Skip to main content

Data Migration from HDFS to JuiceFS

Storage migration for big data should be carefully planned, you can choose to do it seamlessly, or offline.

Hive

JuiceFS Java Client has the unique ability to create symlinks pointing to HDFS, this allows seamless migration from HDFS to JuiceFS.

Take Hive for instance, there are two methods that both achieve seamless migration, both based on the symlink ability, one requires changing Hive metadata while the other does not.

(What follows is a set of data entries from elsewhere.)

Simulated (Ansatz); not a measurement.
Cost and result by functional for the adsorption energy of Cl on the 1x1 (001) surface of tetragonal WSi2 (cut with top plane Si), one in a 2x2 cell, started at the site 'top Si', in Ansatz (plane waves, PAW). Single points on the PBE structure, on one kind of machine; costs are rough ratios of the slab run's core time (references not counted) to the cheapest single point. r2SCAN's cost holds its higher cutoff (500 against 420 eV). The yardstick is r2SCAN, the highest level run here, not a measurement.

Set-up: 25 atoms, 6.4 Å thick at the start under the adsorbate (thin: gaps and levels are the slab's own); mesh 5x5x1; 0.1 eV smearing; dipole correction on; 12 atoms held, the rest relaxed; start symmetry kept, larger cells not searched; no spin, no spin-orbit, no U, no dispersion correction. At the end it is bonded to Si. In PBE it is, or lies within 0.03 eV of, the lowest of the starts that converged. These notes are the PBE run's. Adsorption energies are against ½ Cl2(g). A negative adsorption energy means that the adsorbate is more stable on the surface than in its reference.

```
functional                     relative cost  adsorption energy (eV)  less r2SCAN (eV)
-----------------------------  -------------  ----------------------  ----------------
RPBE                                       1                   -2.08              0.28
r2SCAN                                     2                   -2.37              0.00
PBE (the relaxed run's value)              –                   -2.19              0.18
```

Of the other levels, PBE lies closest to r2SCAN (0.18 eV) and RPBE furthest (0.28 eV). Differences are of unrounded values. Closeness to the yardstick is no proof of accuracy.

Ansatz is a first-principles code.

Method 1: Modify LOCATION metadata

Modify Hive metadata for database / table / partition, replace the LOCATION clause from hdfs://{ns} to jfs://{vol_name}, this gives you finer control over migration scope, you can migrate one db / table / partition at a time.

Preparation

In this step, you'll set up JuiceFS Java Client in Hadoop, create symlinks in JuiceFS that point to HDFS, and migrate the .Trash directory into JuiceFS. After this is done, data still writes to HDFS so there's no risk of data inconsistency.

All HDFS operations will be carried out using superuser, which defaults to hdfs in most cases.

  1. Install JuiceFS Java Client.

  2. Add configuration for JuiceFS Java Client to core-site.xml for relevant services like Hive:

    <property>
    <name>juicefs.migrating</name>
    <value>true</value>
    </property>
  3. Restart relevant services.

  4. Initialize JuiceFS for Hadoop:

    java -cp `hadoop classpath`:${HIVE_HOME}/lib/* juicefs-hadoop.jar com.juicefs.Main hive \
    --src-fs hdfs://{ns} \
    --dst-fs jfs://{vol_name} \
    --init

    This tells JuiceFS to create a symlink / pointing to the HDFS root, like so:

    Symlinks towards HDFS cannot be resolved under a FUSE mount, you may use ls -l to view them, but they are not resolvable under FUSE, only accessible via Java Client.

  5. Initialize the .Trash directory:

    java -cp `hadoop classpath`:${HIVE_HOME}/lib/* juicefs-hadoop.jar com.juicefs.Main hive \
    --src-fs hdfs://{ns} \
    --dst-fs jfs://{vol_name} \
    --init-trash

    Data deletion in HDFS is usually achieved by renaming to under the /user/{username}/.Trash directory, and because renaming across different file systems are not supported, the .Trash directory needs to be migrated early on.

Once this process completes, check juicefs.access-log (defaults to /tmp/juicefs.access.log) for cmd: Lookup (/.MIGRATING,1) to verify that symlink is working as expected.

Data Migration

In this step, you'll modify LOCATION in Hive metadata, and carry out directory structure / actual data migration.

Note that after LOCATION has been changed, data IO is still happening in HDFS, the system will continue to behave like so until full directory structure has been migrated to JuiceFS, and after this happens, we'll begin to migrate existing HDFS data into JuiceFS.

  1. Modify Hive LOCATION metadata:

    java -cp `hadoop classpath`:${HIVE_HOME}/lib/* juicefs-hadoop.jar com.juicefs.Main hive \
    --src-fs hdfs://{ns} \
    --dst-fs jfs://{vol_name} \
    --hive-meta thrift://{host:port} \
    --tables {db_name}[:{table_name} [, {table_name}] ...]

    This process changes LOCATION definition for specified Hive resources, replacing all --src-fs with --dst-fs values, and deals with all associating partitions in the same manner. At this point, Hive accesses data in HDFS through JuiceFS symlink, because of the root level symlink created in the previous steps.

    The above --tables option supports the following format:

    • Specify only database name: --tables {db_name}, this modifies all LOCATION metadata under the database.
    • Specify one or more tables: --table {db_name}:{table_name},{table_name}.
    • --tables option can be repeated to achieve the same result.
  2. Synchronize directory structure:

    java -cp `hadoop classpath`:${HIVE_HOME}/lib/* juicefs-hadoop.jar com.juicefs.Main hive \
    --src-fs hdfs://{ns} \
    --dst-fs jfs://{vol_name} \
    --hive-meta thrift://{host:port} \
    --tables {db_name}[:{table_name} [, {table_name}] ...] \
    --link

    The command looks just like the previous one, except for the trailing --link option, which tells juicefs-hadoop.jar to create symlinks for all directories in HDFS. This operation is pretty fast because it involves only metadata change.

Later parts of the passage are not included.